Corporal

Corporal StripesOriginally referred to a reliable veteran called the capo de'squadra or head of the square. The title changed to caporale by the Sixteenth Century and meant the leader of a small body of soldiers. The French picked up the term in about the Sixteenth Century and pronounced it in various ways, one of them being corporal, which indicates a mixing with the Latin word corpus or French corps (body). The British adopted corporal in the Seventeenth or Eighteenth Century and it has been a part of the army ever since. The British gave the Corporal his two stripes when they started using chevrons in 1803.

Corporal Horace Tysom

Horace Tysom was born in July 1895 in Luton.

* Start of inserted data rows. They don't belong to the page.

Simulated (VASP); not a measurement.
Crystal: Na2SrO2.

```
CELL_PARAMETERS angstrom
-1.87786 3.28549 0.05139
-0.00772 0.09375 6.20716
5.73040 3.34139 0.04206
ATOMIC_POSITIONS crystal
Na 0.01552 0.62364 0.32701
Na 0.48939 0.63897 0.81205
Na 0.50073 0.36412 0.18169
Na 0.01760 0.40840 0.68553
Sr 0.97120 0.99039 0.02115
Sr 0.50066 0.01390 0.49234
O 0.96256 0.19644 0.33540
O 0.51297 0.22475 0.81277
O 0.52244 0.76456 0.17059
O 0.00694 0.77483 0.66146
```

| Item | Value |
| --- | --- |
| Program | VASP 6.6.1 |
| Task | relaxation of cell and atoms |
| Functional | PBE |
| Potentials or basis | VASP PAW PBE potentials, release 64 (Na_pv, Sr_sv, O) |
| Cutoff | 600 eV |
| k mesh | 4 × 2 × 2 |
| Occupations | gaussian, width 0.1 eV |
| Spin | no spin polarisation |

In 1911 he is living at 6 Hibbert Street with his family. His father William George is 44 & is a self employed straw hat manufacturer working at home, with wife Mary 46, assisting him. Kate Elizabeth is 21 & a straw hat machinist, William 19 is a labourer in a foundry, Olive May 10 & 7 year old George Percy, are at school. Horace is 15 years old & is a boot repairer.

Corporal Sydney Eads

FREE AT LAST. Cpl S Eads now in Holland.  The news that Cpl. Sydney Eads, a Lutonian, of the Australians, son of Mr W J R Eads of Rothesay Road and Dunstable Road, Luton, has been released from captivity has been a source of great relief to his relatives.  They live in the hope from day to day that he will soon be back home amongst them.  He was captured in the big push July 1916 and since then has been a prisoner of war in Germany,.  He has been interned in Holland since June this year.